Why, my friend inquired, have you named a police dog after a Bantu tribesman from the Cape Province of South Africa? (Visions of reversed racism coursed through his head: weren't they taking this community-policing thing a little far? Would the Brixton force soon own a German shepherd called Marley?). "It's not like that," said the cop. "We call each new dog litter by a different letter of the alphabet. By the time we'd got to X, there was a litter of 12. Caused the inspector's wife no end of trouble. She 'ad to look in the dictionary: X-ray, Xylophone, Xanthippe ..." He considered. "Then we ran out and we 'ad to call the last one Excalibur, but that's cheating, of course ...". Something wrong with Xenophobe?

The cream of Italy's fashion houses will stand in the dock in Milan next week, accused (like every other citizen of Italy between 25 and 65) of fiscal corruption. Gianfranco Ferre, the cummerbund-bursting Dior director; Giorgio Armani, designer-in-chief to the BBC boardroom; Santo Versace, brother of Gianni and president of his jockey-shirted empire; and Mariuccia Mandelli, who runs the Krizia label, must all explain how they came to slip a bung to the tax authorities five years ago. Their defence is that they were victims of extortion and had no choice. I wish them buona fortuna, natch. But I was scandalised to learn how little the fashion nobs seem to know about the etiquette of bribery. Signor Armani, it seems, has confessed to handing more than 80 million lire in person, the money wrapped in a carrier bag, like some delivery boy from Harrods with a pound of asparagus.

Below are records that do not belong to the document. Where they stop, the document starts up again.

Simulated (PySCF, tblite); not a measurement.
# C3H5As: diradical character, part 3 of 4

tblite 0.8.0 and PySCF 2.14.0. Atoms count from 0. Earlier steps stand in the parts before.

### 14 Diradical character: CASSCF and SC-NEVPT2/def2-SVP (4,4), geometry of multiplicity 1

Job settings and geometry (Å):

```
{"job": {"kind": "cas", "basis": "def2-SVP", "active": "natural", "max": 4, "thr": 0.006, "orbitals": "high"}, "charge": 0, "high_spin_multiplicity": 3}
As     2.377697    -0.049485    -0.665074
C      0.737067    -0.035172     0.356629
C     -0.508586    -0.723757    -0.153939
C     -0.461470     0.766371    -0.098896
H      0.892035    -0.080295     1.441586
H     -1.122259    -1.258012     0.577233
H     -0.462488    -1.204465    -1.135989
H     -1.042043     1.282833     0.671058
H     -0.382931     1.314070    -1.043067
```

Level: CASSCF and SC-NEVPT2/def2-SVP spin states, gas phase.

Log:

Stronzo! Nobody, Giorgio, slips a bag or an envelope across a table any more, with that old I-think-these-documents-may-be-relevant routine. Totally passe. More subtlety is needed, a dash more panache. The fashionable briber offers a three-piece suit to each grim-faced economist, pointing out its lovely seams and flaps and so on, and letting them find the money for themselves. What d'you think back pockets are for, if not for back-handers?

While we're talking Italian, I'm fascinated by the newspaper war that has broken out between L'Unita, La Repubblica and Corriere della Sera, as reported by m'colleague Andrew Gumbel. It seems the warring papers, instead of dropping their prices or co-opting sexy new talent, have started giving away elaborate free gifts, from cassette movies to encyclopaedias, to inspire their readers' loyalties. Cuore magazine, the Roman Private Eye, derisively offered its readers a free journalist with each issue, somebody who would tell them amusing stories, then go outside and cut their hedge.

Call this satire? It's a marvellous idea. There are many people in this country, newspaper readers all, who would give a lot to have, say, Sir Peregrine Worsthorne come round to their modest abode and patronise their taste in furnishings for the day. And who would turn down the chance of having Mr Piers Morgan, late of the News of the World, delivered with their Daily Mirror, ready to run errands, mow the lawn and do the washing up?

A little local row between two journalists is efflorescing nicely. On 1 August, Catherine Bennett, the Guardian's most witheringly scornful media commentator, wrote an interview with David Thomas, the ex-Punch chap whose book Not Guilty: In Defence of the Modern Man was published to abuse a couple of years ago. While alluding to this work, Ms Bennett took a sideswipe at Neil Lyndon, author of that other classic of "masculism", No More Sex War: The Failures of Feminism, which had received similar treatment to Mr Thomas's. Ms Bennett suggested that both men "seemed to be motivated by distinctly personal anxieties and interests". Why, she asked, "did Lyndon seem to hate women so much?".

To you or me, this might seem a passing thrust, a glancing blow, a drive- by pea-shooting. But Lyndon was incensed. He wrote to Bennett in tones of cold fury, demanding that if, having looked through all his published works, she could find any evidence of such "hatred", he would pay pounds 1,000 to the Justice for Women charity. "I gave her a month," Lyndon tells me, "and her time's up. If she can't find anything to back up her claim, she should admit it and pay the pounds 1,000 herself." In your dreams, mate, one is tempted to reply; but Lyndon is serious. "Otherwise, there seems to be no other course for me to take except litigation" - which will mean suing the Guardian and its editor, Alan Rusbridger, as well. "It's time someone did something about these casually damning remarks," says Lyndon darkly.

From Bill Wyman's smelly backyard to the new Gilbert and George art show, the whole country is drowning in ordure. Further evidence comes from North Humberside, home of the pig-farming industry, a vast and lucrative concern vigorously championed from the Commons's back benches by John Townend, the Tory MP for Bridlington.

Now look what's happened. A company called ACMC has applied for permission to build a sow-breeding facility, churning out torrents of piglets yearly. The trouble is the by-product, the fallout, the, ah, Number Twos - oh, for God's sake, the piles of pigshit everywhere. There being no dumping ground nearby, they propose to spread the manure across the fields surrounding the factory. Unfortunately, they also surround four villages, and the villagers are out in rabble and riot. The company looks around embarrassedly for its MP to come and argue the necessity of piglet-output - to find he has joined the protesters. Perhaps if they had studied the electoral role of the village of Sigglesthorne, one of the hamlets about to be enveloped by a tidal wave of pig poo, they'd have discovered the name of Townend, J, towards the bottom.